Find Me

Find new posts at coryhartman.com!

Thursday, August 18, 2011

Jesus and 1st-Century Judaism

The Judaism of Jesus' day had three main components whose roots you can see in the Old Testament.

One component was the temple and the worship associated with it.  Its Scriptural roots are in the Levitical laws of Moses, after the exile it is expressed in the temple/priest-and-Levite focus in Chronicles, Ezra, and Nehemiah, and in Jesus' day it was championed by the Sadducees (i.e., the high priestly family and its partisans).

The second component was the law.  Its roots are in the bulk of Moses' legal corpus, after the exile it appears in the person of Ezra the scribe and in his and Nehemiah's reforms pertaining to intermarriage, the Sabbath, and so forth, and in Jesus' day it was championed by the Pharisees in local synagogues.

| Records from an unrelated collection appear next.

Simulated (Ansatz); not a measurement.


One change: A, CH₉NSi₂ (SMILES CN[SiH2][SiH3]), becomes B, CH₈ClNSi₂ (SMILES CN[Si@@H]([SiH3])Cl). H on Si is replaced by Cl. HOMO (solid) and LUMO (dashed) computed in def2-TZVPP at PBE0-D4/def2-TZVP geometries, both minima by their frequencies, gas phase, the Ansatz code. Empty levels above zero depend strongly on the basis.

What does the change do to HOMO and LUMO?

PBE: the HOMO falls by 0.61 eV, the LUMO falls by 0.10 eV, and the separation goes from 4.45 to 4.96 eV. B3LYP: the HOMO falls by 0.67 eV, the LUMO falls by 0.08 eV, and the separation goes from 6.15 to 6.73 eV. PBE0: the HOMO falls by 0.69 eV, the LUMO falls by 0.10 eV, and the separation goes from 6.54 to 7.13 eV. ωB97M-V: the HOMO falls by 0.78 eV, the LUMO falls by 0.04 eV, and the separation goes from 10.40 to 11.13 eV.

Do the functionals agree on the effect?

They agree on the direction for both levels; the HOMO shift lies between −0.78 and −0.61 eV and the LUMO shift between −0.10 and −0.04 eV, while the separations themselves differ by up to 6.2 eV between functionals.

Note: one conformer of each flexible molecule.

The third component was the coming reign of God.  Its roots are in "day of Yahweh" prophecies throughout the prophets, during and after the exile it takes on an increasingly apocalyptic tone and style in Daniel and in parts of Ezekiel and Zechariah, and in Jesus' day it was championed most forcefully by insurrectionist Zealots and by the kind of community that lived at Qumran and wrote/transcribed the Dead Sea Scrolls.

These three components are not discrete categories.  Most likely the mass of Jews were influenced by and held to all three of them.  Even the leaders of these components held to all three for the most part despite their emphasis on one in particular.

Jesus, in his person, life, and teaching, adopts all three and transforms all three.

Jesus maintains that temple-worship is crucial, but he maintains that his body itself is the temple.  Paul describes the church as Jesus' body and thus the temple of God so that anyone who is part of it can worship, as Jesus said, "in spirit and in truth."  The author of Hebrews points out that Jesus' sacrificial death gave access to the true temple in heaven to those who believe in him.

Jesus insists that the law will never go away but also that he is the living fulfillment of it, the one Paul calls "the goal [telos] of the law" (Rom. 10:4), the one the author of Hebrews says establishes a new covenant.  What distinguishes the new covenant and its law from the old one is not its content but its location—it applies inside a person's heart and mind, not outside on a person's body—and its permanence—Christ's sacrifice and the forgiveness that comes from it is once-and-for-all.  Anyone associated with Christ is by nature a lawkeeper because that person keeps the Living Law himself who transforms his or her nature into Jesus' own by his Spirit.

Jesus relentlessly asserts that the reign of God is close, but he insists the the reign of God is an invisible reality that exists wherever there is someone who submits to it and to Jesus, its king, even now despite the powers-that-be.  It's a reign that's not of this world but works invisibly through all of it like yeast through dough.  The reign of God will become visible when Jesus returns in glory but will be inherited only by those who receive it now while it's hidden by receiving Jesus himself.

In sum, Jesus takes the physical temple, law, and coming reign of Judaism and converts them into a spiritual temple, law, and coming reign all located in himself but which have physical results in the behavior of those who believe in him.

In the Jewish revolt against Rome in A.D. 66-73, the physical temple was destroyed.  In that war, the Kitos War of 115-117, and the Bar Kochba Revolt of 132-136, attempts to establish a physical reign by force were crushed.  The only options that remained to Judaism in the second century were the physical law on the one hand and the spiritualized versions of temple, law, and reign in Christianity on the other.  From that time on, almost all Jews chose the former.

It is interesting that with the founding of the state of Israel the physical reign of Judaism has at least partially been reestablished after a long hiatus (partially in that it is not a legal theocracy).  It is also interesting how many Christians are eager for Israel's physical law, physical reign, and (as they hope) physical temple to reappear and coalesce given that the church has confessed for 2,000 years that we already possess the true and eternal forms of all three in Christ.  (That's probably a post for another time.)